Did I ever tell you the story of my very first major purchase? I didn't? Well, gather around friends, some one grab me a Diet Pepsi from the fridge.
I was around twelve years old and I had a sweaty wad of one dollar bills I had earned babysitting my dear nieces and nephews. I had been saving for months to get a brand spankin' new ten speed bike.
I went to Coast-to-Coast on Main Street and there she was.....bright yellow, with curled down racing handle bars. $98 slapped down on the worn wooden counter and she was mine. Everything about that bike was skinny, from the handle grips all the way to the tires. And the seat, oh man that seat was skinny and so very hard! Who was the sadistic a-hole that designed that bike seat and is he still laughing today when he thinks about the pain that he inflicted on young girls in the mid to late 1970's?
Unfortunately, that bike seat was only the beginning of the pain in store for my twelve year old self. It was a hot summer day, I spent the afternoon at the swimming pool, before joyfully speeding off to my sisters house across town. I was feeling the wind in my face, the ruffles on my one piece were flying behind me when my skinny front tire abruptly slammed down into the grate of a storm drain. I flew through the air, I may even have done a flip, that part is a little hazy. I remember that after sitting up to examine my bloody, gravel encrusted knees and palms, I surreptitiously glanced around to see if any one had witnessed my fall. To my everlasting horror, I saw the picture window in the house to my right was filled with laughing teenage boys vying for the best view of the freak show sitting in the gutter outside their house!
Those boys witnessing and enjoying my misery scarred much deeper than the fall itself. I quickly got up and rode carefully to my sisters and showered the gravel and road grime off my bruised body. Then I broke into my sisters liquor cabinet and drowned my pain in Jack Danial's Tennessee Sipping Whiskey. Thus started the downward spiral that is my life today.
True story, all but the whiskey and the downward spiral bit. I threw that in for dramatic effect. I don't think any of my sisters ever actually owned a liquor cabinet.
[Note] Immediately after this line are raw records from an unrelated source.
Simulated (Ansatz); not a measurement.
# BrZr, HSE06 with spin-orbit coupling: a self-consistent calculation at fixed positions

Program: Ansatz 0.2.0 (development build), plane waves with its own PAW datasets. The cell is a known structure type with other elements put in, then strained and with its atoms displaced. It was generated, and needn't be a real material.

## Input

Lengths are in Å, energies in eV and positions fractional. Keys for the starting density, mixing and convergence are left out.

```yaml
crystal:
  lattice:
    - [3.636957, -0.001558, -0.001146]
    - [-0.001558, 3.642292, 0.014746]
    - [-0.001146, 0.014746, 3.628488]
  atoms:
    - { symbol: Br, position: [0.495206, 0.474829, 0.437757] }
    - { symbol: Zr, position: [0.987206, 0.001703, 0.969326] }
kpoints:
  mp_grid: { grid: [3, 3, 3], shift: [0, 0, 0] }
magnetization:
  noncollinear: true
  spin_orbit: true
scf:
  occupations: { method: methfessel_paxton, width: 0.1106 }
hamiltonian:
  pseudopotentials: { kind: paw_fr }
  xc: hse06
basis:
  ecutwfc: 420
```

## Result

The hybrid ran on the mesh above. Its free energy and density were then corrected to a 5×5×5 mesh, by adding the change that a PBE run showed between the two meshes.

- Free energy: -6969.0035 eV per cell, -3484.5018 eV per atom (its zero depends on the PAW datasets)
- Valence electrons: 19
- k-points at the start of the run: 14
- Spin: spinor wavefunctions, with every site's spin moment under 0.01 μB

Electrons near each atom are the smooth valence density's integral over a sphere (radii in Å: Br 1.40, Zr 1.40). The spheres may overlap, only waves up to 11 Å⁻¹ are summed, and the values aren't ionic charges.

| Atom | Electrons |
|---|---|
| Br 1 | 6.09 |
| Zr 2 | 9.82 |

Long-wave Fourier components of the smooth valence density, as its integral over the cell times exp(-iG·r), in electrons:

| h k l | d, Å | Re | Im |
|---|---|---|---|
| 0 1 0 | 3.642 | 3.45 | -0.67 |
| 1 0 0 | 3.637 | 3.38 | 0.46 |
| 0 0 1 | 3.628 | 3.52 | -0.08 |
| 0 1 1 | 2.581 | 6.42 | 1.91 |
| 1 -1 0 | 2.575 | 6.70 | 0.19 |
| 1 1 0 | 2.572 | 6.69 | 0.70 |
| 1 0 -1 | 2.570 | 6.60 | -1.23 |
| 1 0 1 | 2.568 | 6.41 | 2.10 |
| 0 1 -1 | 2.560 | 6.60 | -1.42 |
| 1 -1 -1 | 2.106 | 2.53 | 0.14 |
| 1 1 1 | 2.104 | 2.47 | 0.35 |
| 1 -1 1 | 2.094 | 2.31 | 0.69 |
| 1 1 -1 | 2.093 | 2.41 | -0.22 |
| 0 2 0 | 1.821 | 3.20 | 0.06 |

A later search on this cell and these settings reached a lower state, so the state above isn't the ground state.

I do wish my twelve year old self had flipped those Maassen boys off! One of those boys is now over 50 years old and drives my kids school bus. I think I'll flip him the bird when he drops the boys off after school today! Just kidding....I think.
Have any of you embarrassed yourself in front of others? Care to share? Do you dare to share?
Home Sweet Home! by The Pioneer Woman
4 years ago
9 comments:
Oh my, my sister had a summer sausage sandwich when we were kids but forgot to take the red outer wrapping off the sausage. She found out the body doesn't break these down. For some reason she told me this fact, not sure why, and I promised never to tell. I still have not told anyone and don't plan to.
Thanks for the story. Here I was feeling so depressed and sorry for myself but then I read your story and broke out into gales of laughter. I feel so much better...
rkk, laughter? You are laughing? I bare the scars on my psyche and you laugh gales? You are supposed to share your scars not inflict more on me! Just kidding, I laugh in the face of my pain and humiliation.
much younger brother, rkk told me that secret of hers too. No big deal.
I have had my share demoralizing moments. I don't want to go into details so I will just give some one word hints....sandpaper...fire...balls...bacon. Yes, I am still traumatized.
Welcome Jake,
Thanks for sharing, I can't connect bacon to sandpaper. Need another word.
Grease
superglue
Hit Speed 10 and a bump = a little poor girl matching her bike's name. What a sad story.
Your brothers are mean! Didnt I here that in your past time you would tie people up in rope and hang them up side down or something?
Ugh.. I totally wiped out on one of those razor scooters when I tried to turn while going really fast downhill. And I was like 17, and with some of my friends. It was embarrassing. And painful.